There’s a weird/complicated issue here that you don’t have with other splits like men/women and white/black: people self-identify as Hispanic, and that self-identification changes over time. In particular, Hispanics are shifting their classification from Hispanic->White over time, which obviously doesn’t happen at any large scale for men/women and white/black splits.
If the choice to self-identify as white is non-random, which it almost certainly is, you can see “trends” in Hispanic voting which aren’t trends at all.
For example, picture a starting group of 100,000 Hispanics in 2016 who split 70/30 Dem/Rep. 20% of those individuals self-identify as white in 2020, and those who do are 90/10 Dem/Rep. Assume that no individual voter changed their party preference from 2016 to 2020. What you’re left with are 20,000 new white voters that are split 90/10 Dem/Rep, and 80,000 Hispanic voters that are split 65/35 Dem/Rep.
Holy shit! The Hispanic vote went from 70/30 Dem/Rep in 2016 to 65/35 Dem/Rep in 2020. What are Dems doing to lose Hispanic voters? Absolutely nothing - what you’re observing is just the effect of individuals choosing whether to self-identify as Hispanic.

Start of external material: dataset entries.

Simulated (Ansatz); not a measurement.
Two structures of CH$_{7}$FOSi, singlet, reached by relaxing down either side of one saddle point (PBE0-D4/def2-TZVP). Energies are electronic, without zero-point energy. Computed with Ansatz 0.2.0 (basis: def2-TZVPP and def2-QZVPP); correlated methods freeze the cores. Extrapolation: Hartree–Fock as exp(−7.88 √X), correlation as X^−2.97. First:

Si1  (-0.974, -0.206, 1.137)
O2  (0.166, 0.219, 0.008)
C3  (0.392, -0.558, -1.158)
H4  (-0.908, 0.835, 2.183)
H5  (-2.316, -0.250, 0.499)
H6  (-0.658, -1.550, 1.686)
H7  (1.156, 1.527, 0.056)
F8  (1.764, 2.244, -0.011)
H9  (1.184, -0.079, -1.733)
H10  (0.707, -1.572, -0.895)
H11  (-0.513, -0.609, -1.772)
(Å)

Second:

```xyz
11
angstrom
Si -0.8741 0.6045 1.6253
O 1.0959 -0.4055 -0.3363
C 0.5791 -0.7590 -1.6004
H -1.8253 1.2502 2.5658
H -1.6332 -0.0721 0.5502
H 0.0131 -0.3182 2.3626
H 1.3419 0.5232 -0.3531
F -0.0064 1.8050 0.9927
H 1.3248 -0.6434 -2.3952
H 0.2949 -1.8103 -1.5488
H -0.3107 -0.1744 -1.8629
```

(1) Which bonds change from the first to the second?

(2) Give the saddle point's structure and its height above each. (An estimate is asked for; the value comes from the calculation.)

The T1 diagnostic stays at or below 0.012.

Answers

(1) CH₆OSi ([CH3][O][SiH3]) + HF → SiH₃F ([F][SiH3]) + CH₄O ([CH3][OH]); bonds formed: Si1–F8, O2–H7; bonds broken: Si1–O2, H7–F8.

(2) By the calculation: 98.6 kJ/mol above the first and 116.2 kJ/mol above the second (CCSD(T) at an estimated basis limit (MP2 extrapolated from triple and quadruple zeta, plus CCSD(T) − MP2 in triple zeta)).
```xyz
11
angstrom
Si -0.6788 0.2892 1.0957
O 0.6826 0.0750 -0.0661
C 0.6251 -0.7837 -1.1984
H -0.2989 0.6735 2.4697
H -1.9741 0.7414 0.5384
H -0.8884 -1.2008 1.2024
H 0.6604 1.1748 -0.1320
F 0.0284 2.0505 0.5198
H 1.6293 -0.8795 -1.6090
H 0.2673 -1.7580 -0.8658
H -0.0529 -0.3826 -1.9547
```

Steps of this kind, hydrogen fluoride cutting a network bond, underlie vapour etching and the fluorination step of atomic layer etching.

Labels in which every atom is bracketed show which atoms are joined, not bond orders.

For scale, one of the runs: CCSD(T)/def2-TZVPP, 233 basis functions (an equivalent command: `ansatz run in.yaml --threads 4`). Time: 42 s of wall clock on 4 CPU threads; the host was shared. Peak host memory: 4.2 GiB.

I’m obviously not an expert, but my guess is that there are systematic differences between Hispanics who retain their self-identified Hispanic status and those who shift towards identifying as white.
Huh, I didn’t realized that Center for American Greatness was literally Trump’s Super PAC rather than being a technically-unaffiliated conservative website. I don’t know why Nate both wrote and feels beholden to rules that flag polls coming from campaigns but not Super PACs as being partisan and thus de-emphasized, but that seems like a substantial and fairly obvious oversight that should have been corrected a while ago and for which there’s no excuse not to correct now. I can understand his reluctance to relegate Rasmussen and Trafalgar based on his existing criteria, but excluding a Super PAC from being partisan because it’s not technically a campaign is really stupid.
In 2008 and 2012, when Nate wrote a lot more about his developing methodology, he noted that LV screens tend to produce outcomes about 1 point more favorable to Republicans than RV screens, maybe a little more, a reflection of the fact that the olds are much more reliable voters. He did it so he could appropriately mix LV and RV polls in the same model. This year, I’ve seen on several occasions instances where Biden fared better in the LV screen than in the RV one, which used to be really rare.
Wasn’t that what Rasmussen claimed he was doing the whole time when he binked some election everyone else was wrong about? Seems like I remember something about that, him saying he only polled LV and never RV like other polling outfits.
I do think in a polling situation most people prefer not to come off as ignorant and/or non caring, so being saying they are undecided is likely the shield they grab on to.
I do wonder how various polls handle respondents who are non committal to any choice. Are they steered to an undecided choice? Are they just automatically marked undecided? Why don’t we have a 87 minute documentary on Netflix titled “Undecided”?
Not since 2008 have I ever seen a pollster never do LV screens, at least not that I can recall. Typically you will see RV-only polls in the spring and earlier, and then they transition to doing LV screens in the summer, when they’re more reliable.